The head of Microsoft's customer relationship management software business Thursday parried verbal attacks by executives from rival Salesforce.com over Microsoft's belated introduction of a hosted CRM offering last week.
"Talk is cheap," Brad Wilson, general manager of Microsoft's Dynamics CRM unit, said in an interview at the company's Worldwide Partner Conference 2007 in Denver. "We are more generous to partners, more affordable to customers and we have a better product."
For instance, Wilson said, Microsoft's promised compensation to business partners that resell and support its new Dynamics Live CRM software -- amounting to 10 percent of the license revenue annually -- beats what is paid by other vendors, including Salesforce.com.

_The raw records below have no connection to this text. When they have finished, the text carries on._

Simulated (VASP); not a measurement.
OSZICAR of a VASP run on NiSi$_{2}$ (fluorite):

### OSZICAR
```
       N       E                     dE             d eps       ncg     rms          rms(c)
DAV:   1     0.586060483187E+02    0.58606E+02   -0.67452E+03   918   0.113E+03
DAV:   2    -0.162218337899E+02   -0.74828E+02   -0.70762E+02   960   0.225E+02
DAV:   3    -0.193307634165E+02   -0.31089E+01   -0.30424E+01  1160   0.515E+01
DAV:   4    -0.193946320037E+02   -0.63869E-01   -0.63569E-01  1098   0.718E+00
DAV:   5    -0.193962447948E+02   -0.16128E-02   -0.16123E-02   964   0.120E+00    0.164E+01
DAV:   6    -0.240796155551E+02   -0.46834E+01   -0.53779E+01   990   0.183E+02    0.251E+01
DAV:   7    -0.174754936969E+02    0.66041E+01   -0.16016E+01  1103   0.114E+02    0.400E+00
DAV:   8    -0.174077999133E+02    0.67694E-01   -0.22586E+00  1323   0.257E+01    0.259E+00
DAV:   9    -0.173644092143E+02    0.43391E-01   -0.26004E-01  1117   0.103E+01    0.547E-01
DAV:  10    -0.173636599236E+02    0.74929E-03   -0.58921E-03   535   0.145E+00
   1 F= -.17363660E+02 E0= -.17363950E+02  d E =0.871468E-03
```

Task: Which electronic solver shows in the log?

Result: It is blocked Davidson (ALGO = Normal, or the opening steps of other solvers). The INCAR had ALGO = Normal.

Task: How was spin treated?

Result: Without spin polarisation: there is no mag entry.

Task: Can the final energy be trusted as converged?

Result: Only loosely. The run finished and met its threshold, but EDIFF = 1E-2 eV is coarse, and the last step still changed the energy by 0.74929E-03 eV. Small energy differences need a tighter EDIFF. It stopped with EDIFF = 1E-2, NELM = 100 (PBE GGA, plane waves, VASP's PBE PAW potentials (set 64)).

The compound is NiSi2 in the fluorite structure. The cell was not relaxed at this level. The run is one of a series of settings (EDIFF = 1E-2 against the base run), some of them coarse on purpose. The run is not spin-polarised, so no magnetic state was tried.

On Tuesday at the conference, Microsoft unveiled the long-expected Live CRM technology, a hosted offering that drastically undercuts Salesforce.com's more-established software on price. Microsoft said it will charge as low as US$39 per user on a monthly basis, about 40 percent less than Salesforce.com's lowest monthly price of $65 per user.
Marc Benioff, Salesforce.com's CEO, responded on Wednesday, saying that Microsoft's pricing "speaks more to the inferior quality of the technology than its competitiveness as a product."
Salesforce.com "isn't sold in Best Buy," Benioff continued. "It's sold by a professional services organization that delivers the right price to the customer and answers all their needs."
Bruce Francis, vice president of corporate strategy at Salesforce.com, also chimed in, quipping that Microsoft "has announced this service more often than Roger Federer has won Wimbledon."
But Wilson also cited improvements that Microsoft is making in its upcoming "Titan" release of Dynamics CRM, which will be the base version for the hosted offering. The promised enhancements include a "multitenancy" feature that will make the software run more efficiently, he said.
Steve DeMarco, vice president of business development at Xactly Corp., a San Jose-based vendor of hosted sales management software, said he was impressed by demos of Dynamics Live CRM that he saw at the Microsoft partner conference.
"I thought that it was very functionally rich, and that it looked ideal for that focused marketplace Microsoft does so well in," DeMarco said. Xactly's software is currently integrated with Salesforce.com's CRM applications, but DeMarco said the company plans to tie it to Microsoft's on-demand offering as well.
Microsoft said an "early access program" for Dynamics Live CRM will begin during the current quarter and continue until year's end. The software will be offered in both professional and enterprise editions and will initially be hosted in Microsoft's corporate data centers, although the company plans to allow business partners to begin hosting the applications late this year.